There’s an ancient debate over whether wild animals age in the way humans do, or indeed at all. Of course they do, but this isn’t at all obvious since few wild animals live long enough to die of age, or even long enough for aging effects to become obvious.

wat10000 10 hours ago | parent | prev [-]

> At least a deer is on the lookout for something real.

That is pretty much my point. Humans have the luxury of being anxious about stuff that’s not really a threat. Animals mostly don’t.

The ones who do are the ones who have come closest to achieving human luxury. My cats are often calm. They also get upset when they want to go outside but it’s cold.

Maybe I’m just projecting and my perception of animals as constantly worried about eating or being eaten is not real. Or maybe you’re projecting and your perception of calm is not real. Judging the mental state of animals is very difficult.

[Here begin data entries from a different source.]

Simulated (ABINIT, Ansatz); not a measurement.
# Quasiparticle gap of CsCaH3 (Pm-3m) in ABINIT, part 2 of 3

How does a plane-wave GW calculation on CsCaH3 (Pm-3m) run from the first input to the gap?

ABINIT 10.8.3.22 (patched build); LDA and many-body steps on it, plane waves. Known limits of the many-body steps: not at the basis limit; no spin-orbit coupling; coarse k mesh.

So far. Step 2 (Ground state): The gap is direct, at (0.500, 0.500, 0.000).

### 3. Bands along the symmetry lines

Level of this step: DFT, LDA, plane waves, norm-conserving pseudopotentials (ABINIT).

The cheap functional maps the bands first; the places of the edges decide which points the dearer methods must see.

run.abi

phantasmish 13 hours ago | parent | prev [-]

I think it’s mostly an observation about unforced discontent, which is a notable (defining?) feature of human existence that’s apparently (at least) much rarer in the rest of nature. I doubt people much closer to nature, death, and killing than most modern OECD-state humans weren’t aware that animals suffer, nor that they must sometimes run to catch their food.

It might be worth interrogating the original language of the work, which I’ve not done. The translator may be depending on the reader’s cooperation here.

wat10000 12 hours ago | parent [-]

I do think that’s true, but largely because animals mostly don’t have the luxury of being out of survival mode. They can’t have unforced discontent when it’s constantly being forced.

I’m sure the ancients were aware that animals suffer. I think it’s noteworthy that the passage in Luke was talking about plants, not animals. It’s hard to imagine effort and discontent in an organism with no brain.

In any case, I’m definitely not taking life advice from an apocalyptic cult telling me not to plan for the future and give away all my possessions because their god will provide.